Major investments in highways, tourism, logistics and public infrastructure have transformed sections of Jamaica. New opportunities are emerging in technology, renewable energy and the creative economy. Much has changed, yet an uncomfortable question remains.
Has development reached all Jamaicans equally? For the people of rural Jamaica, the answer is a resounding no. 
The Gleaner editorial of July 11, ‘Strengthening rural development’, reminded us of challenges in facing rural Jamaica, including higher rates of poverty and a paucity of opportunities for rural Jamaicans. It again underscores a point I made in my Sectoral Debate presentation - where a Jamaican is born is still a major determinant of the opportunities available throughout life.
For rural Jamaicans, distance often functions as an invisible tax. So do terrible roads, lack of reliable access to water, absence of health and development services, weak local authorities, and poorly run community development services. 
These challenges are often explained as the inevitable consequences of geography. They are not. They are, in significant measure, the legacy of history.
If Jamaica is serious about building a more equitable and prosperous society, we must begin to understand rural development differently. We should see it not simply as another sector competing for public resources, but as part of the unfinished work of Emancipation. 
It is for this reason that I propose reparatory development–using today’s public policy and investment to repair patterns of exclusion that were created over centuries and have become commonplace.
We must start by understanding how the past continues to shape the present.
When slavery was abolished in Jamaica in 1838, one of humanity’s greatest injustices came to an end. Freedom was won through extraordinary courage, sacrifice and resistance by enslaved Africans and their descendants. But while legal freedom was achieved, economic dependency was nurtured.
The great plantations remained largely intact. Compensation was paid by the British government and people to enslavers for the loss of what the law then regarded as their “property”. To compensate the slave owners, Britain took out a massive loan equal to 40 per cent of the annual budget – they only finished paying it off in 2015. 
The newly emancipated inherited none of the wealth built on broken and dead African bodies for many generations.
Many had cultivated provision grounds during slavery, producing food for their families and, in some cases, for local markets. Those plots represented more than places of cultivation. They represented knowledge, independence, resilience and hope. Yet Emancipation did not bring a broad transfer of ownership of the lands they had worked, nor a meaningful programme of land redistribution that would allow formerly enslaved families to establish secure and independent livelihoods.

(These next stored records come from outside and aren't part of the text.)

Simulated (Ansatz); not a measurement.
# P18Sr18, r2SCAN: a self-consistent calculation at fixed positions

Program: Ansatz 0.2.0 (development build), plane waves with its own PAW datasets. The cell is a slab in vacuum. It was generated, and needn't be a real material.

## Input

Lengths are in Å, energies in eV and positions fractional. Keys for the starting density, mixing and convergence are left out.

Many of Jamaica’s rural settlements emerged not from deliberate planning or strategic investment, but from necessity. In time, thousands of freed people became ‘squatters’ –not because they rejected the law, but because the economic settlement following Emancipation was not focused on helping the people access land on which to build homes, raise families and earn a living. Communities grew where land could be found, often far from markets, infrastructure and public services. 
It reminds us that if disadvantage was created through deliberate historical decisions, it can also be reduced through deliberate public policy.
History leaves more than monuments. It leaves institutions, patterns of land ownership, and economic relationships. It even leaves a physical geography of opportunity and disadvantage.
These costs rarely appear in national accounts. Yet they reduce productivity, discourage investment, and diminish quality of life every single day.
Development policy often responded to these challenges through isolated projects rather than integrated planning. Each intervention has value, but none on its own is transformative.
Nearly two centuries after Emancipation, rural Jamaica cannot depend on chance. It cannot depend on prosperity gradually finding its way into every valley and hillside, nor on isolated projects that address one problem while leaving others untouched. If history helped create these inequalities, deliberate public policy must help dismantle them.
That requires a different philosophy of development.
It requires reparatory development.
Reparatory development begins with a simple proposition: if historical injustice helped shape today’s inequalities, then public policy should consciously work to reverse them. It asks not only, where is investment needed? but also, where has history left the greatest deficits?
Communities that have experienced generations of underinvestment often require sustained attention if they are to enjoy the same opportunities as those that have benefited from decades of infrastructure, public services and economic activity.
In that sense, reparatory development complements Jamaica’s pursuit of international reparations. The call for reparations rightly seeks acknowledgement of historical wrongs and compensation for the wealth extracted through slavery. But reparatory justice should also shape how we use national resources.
Every road that reconnects an isolated farming community, every modern water system that frees families from chronic scarcity, every broadband connection that allows a young entrepreneur to compete globally, every school strengthened, every community centre transformed into a hub for learning, enterprise and culture, becomes part of a broader national project of repair.
Reparatory development is about finally giving many rural communities what history denied them – a fair opportunity to prosper.
That is what completing Emancipation looks like - repairing, through deliberate national action, the inequalities that history left behind.
Emancipation abolished slavery. Reparatory development completes Emancipation.